Royals need BJs too

For some reason, I spent about twenty minutes of my trip to New York last week watching coverage of the much ballyhooed Royal Wedding.

And I would be lying if I said it didn’t inspire occasional flutter from the tail of the cold dead fish inside my chest cavity. When Kate smiled with a disarming sort of nervousness, for example, like she was just any girl getting married to just any boy, and she was in love. Or the way she comforted the little girl who was afraid of the jets. I came over rather grandmotherly at that point, thinking it was about time she and old William started popping out some curly-haired, scowling tots of their own. Or the way he looked at her and told her she was beautiful, which was truthful of him, and also quite sweet.

I liked those bits.

But mostly, it was awful.

Not the wedding itself; it was a wedding. Weddings are all right. It was the commentary. The endless, relentless analysis of every last point of minutiae. The deliberation over the significance of two kisses on the balcony instead of one (GASP). Speculation as to the subtext of the colour of the Queen’s skirt suit. That ever-present murmured comparison, floating in the air like her ghost itself… di…an…aaahhhh. It was like sitting in on a first-year critical theory lit class who’d run out of reading material.

Yawn.

I’m satisfied with what was immediately apparent; she looked lovely, the dress was nice, they seem to genuinely like each other (how novel!) and he’s balding a bit but wearing it well. Done.
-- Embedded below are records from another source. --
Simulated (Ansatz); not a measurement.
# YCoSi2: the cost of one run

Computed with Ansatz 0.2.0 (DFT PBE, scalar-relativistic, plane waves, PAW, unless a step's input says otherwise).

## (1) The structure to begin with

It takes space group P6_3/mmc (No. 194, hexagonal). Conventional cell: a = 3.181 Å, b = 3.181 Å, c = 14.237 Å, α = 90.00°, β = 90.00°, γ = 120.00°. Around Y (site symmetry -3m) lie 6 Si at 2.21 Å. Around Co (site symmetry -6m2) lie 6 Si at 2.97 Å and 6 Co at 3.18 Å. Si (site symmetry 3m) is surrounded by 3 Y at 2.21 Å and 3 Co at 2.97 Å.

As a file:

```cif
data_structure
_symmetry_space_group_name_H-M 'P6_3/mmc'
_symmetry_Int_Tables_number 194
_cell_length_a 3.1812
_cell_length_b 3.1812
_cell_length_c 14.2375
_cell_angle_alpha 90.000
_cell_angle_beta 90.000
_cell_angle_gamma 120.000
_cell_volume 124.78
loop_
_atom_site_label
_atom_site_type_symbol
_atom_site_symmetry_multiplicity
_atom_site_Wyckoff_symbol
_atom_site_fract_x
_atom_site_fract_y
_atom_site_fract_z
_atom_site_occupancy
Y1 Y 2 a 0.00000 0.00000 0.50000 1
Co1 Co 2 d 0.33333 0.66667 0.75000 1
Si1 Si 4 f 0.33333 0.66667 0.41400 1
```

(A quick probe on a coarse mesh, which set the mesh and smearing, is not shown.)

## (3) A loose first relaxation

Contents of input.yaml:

If we’re going to speculate endlessly, why don’t we fast forward a bit, hmmm? Sayyy… to about 10pm onwards? What was the foreplay like? Did she stash a sparkly purple rabbit habit in her garters? Were they too exhausted to do anything after a day of waving incessantly at screaming strangers and they just went straight to sleep because, let’s face it, they’ve been living together for nine years already anyway? And, most importantly, does this last bit count as treason and should I be worried? Whatever, though. They totally lick each other’s bits, and that is something that brings me endless amusement to picture.

Also, I just pictured him doing her doggy-style while still wearing the top part of his bright red Prince Charming wedding suit. It was very good. It was very good indeed.